[news.admin] Yet Another Cnews Thread

alexis@panix.uucp (Alexis Rosen) (06/13/91)

In article <1991Jun12.001917.239@gacvx2.gac.edu> dan@gacvx2.gac.edu writes:
>Greetings,
>[Sarcasm deleted]
>I would think that it would be better for the authors of cnews and other news
>systems to spend the time preventing their software from sending out old news,
>by fixing the conditions that cause old news to be sent, rather than filtering
>it from the net at large. 

Funny. That's exactly what they are doing. And certain people are bitching
overloudly and overlong about exactly that. You can't win.

Honestly, I don't see why this topic stays alive. Everyone knows what everyone
else thinks. Bitching and moaning about it isn't going to change things. So
can we drop it already?

If you want to do something about it that's different. The only solution I
like (which I posted a few days ago) has recieved no reply. A few other
solutions were proposed, but none are practical (I think) because they require
Henry to waste a lot of time writing code that needn't be written. If my
solution won't work, or if someone has a better one, well, let's hear it.
But-
1) If it requires H.S. and G.C. to write a lot of code, save your breath.
   They've got better things to do.
2) If it requires many many sites on the net to implement it (or even many
   Cnews sites), save your breath. Without being integrated into Cnews, it
   won't ever make it into the majority of sites.
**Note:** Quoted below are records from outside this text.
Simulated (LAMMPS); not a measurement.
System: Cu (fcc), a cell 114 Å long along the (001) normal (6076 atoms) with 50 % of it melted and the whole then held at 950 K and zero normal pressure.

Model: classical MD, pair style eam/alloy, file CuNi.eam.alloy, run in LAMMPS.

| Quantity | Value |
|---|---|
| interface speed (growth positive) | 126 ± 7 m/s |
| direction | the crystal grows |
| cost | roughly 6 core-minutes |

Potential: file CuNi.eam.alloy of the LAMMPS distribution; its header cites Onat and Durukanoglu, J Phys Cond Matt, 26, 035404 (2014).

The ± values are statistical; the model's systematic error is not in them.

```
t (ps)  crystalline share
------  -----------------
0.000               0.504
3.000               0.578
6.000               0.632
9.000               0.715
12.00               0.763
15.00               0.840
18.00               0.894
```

BTW, there is an extremely-low-sophistication method of dealing with all this
that won't chew up too much bandwidth. Have automated scripts which send bounce
messages to sites sending out bad headers... But run them only once a month.
If every admin who reads this group set up such a script (trivial to write),
it still wouldn't be a major strain on bandwidth. The filtering effect of Cnews
would preserve locality of error-reporting, so that most bad hosts would only
get messages from a few hosts.

Come to think of this, I think Henry mentioned that he did something like this
before he released the new Cnews. But I wouldn't swear to it.

---
Alexis Rosen
Owner/Sysadmin, PANIX Public Access Unix, NY
alexis@panix.com
{cmcl2,apple}!panix!alexis

moraes@cs.toronto.edu (Mark Moraes) (06/14/91)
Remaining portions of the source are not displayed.